Mali / Niger: Towards greater control of Chinese investment in the extractive sectors

Faced with practices deemed non-compliant by certain Chinese companies in the mining and oil industries, Mali and Niger have tightened their policies on foreign investment regulation. The authorities of these two Sahelian countries have decided to take strict measures to protect their natural resources and ensure better compliance with local regulations.
In Mali, the issue of illegal mining involving Chinese operators has sparked a firm response from the government. On March 25, 2025, Prime Minister Abdoulaye Maïga summoned Chinese Ambassador Chen Zhihong for a meeting attended by several government officials. The goal was to review illegal mining activities recorded between 2021 and 2025, along with their environmental and social impacts.

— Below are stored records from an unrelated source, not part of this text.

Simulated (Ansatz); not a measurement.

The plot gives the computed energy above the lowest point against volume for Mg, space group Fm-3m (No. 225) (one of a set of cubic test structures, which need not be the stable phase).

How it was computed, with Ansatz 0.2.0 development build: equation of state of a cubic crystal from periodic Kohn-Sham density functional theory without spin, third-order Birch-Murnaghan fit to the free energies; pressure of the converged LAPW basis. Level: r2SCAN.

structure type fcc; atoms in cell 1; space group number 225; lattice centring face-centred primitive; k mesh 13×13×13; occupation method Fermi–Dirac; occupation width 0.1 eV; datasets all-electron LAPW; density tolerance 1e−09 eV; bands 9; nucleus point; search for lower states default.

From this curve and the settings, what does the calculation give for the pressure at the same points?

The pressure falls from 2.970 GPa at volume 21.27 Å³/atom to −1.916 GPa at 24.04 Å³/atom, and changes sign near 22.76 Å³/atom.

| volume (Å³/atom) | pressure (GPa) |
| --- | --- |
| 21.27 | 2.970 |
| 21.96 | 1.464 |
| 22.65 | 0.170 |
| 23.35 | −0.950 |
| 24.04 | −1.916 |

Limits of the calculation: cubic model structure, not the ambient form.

Malian authorities demanded an immediate halt to these practices and strict adherence to national laws regarding the exploitation of natural resources. As part of this, permits for artisanal mining granted to foreigners have been suspended. This decision follows a tragedy that occurred on February 17, 2025, in Bilalikoto, where a mining accident claimed the lives of 48 people, highlighting the dangers of uncontrolled exploitation.
Meanwhile, Niger has taken drastic measures against the China National Petroleum Corporation (CNPC), the main Chinese investor in the oil sector. The Nigerien authorities accuse the company of failing to respect reforms aimed at promoting local employment and prioritizing foreign labor over Nigerien citizens.
To demonstrate its firmness, on March 6, 2025, Niamey revoked the operating license of the Soluxe International Hotel, a property owned by Chinese interests. Furthermore, a series of reforms have been imposed, including the standardization of salary scales, the appointment of Nigerien executives to key positions, and a better distribution of subcontracting contracts in favor of local businesses. These decisions are in line with Ordinance No. 2024-34, which requires foreign companies to promote national talent.
These measures are part of a broader trend of reaffirming the economic sovereignty of the Sahelian states. Since the regime changes in Mali in 2020 and Niger in 2023, the new authorities have sought to rethink their international economic relations to better control the exploitation of natural resources, reduce dependence on foreign partners, and address popular demands in response to observed abuses.
This shift marks a turning point in Sino-Sahelian relations. In light of the new demands from the governments of Mali and Niger, China will likely need to adjust its investment strategy if it wants to maintain its influence in the region. The Chinese Ambassador to Mali has already proposed a coordination mechanism to better regulate investments and avoid conflicts. A similar approach could be considered in Niger, but the discussions are expected to be complex. This reconfiguration of partnerships could thus redefine the terms of cooperation between these African nations and the Chinese economic power.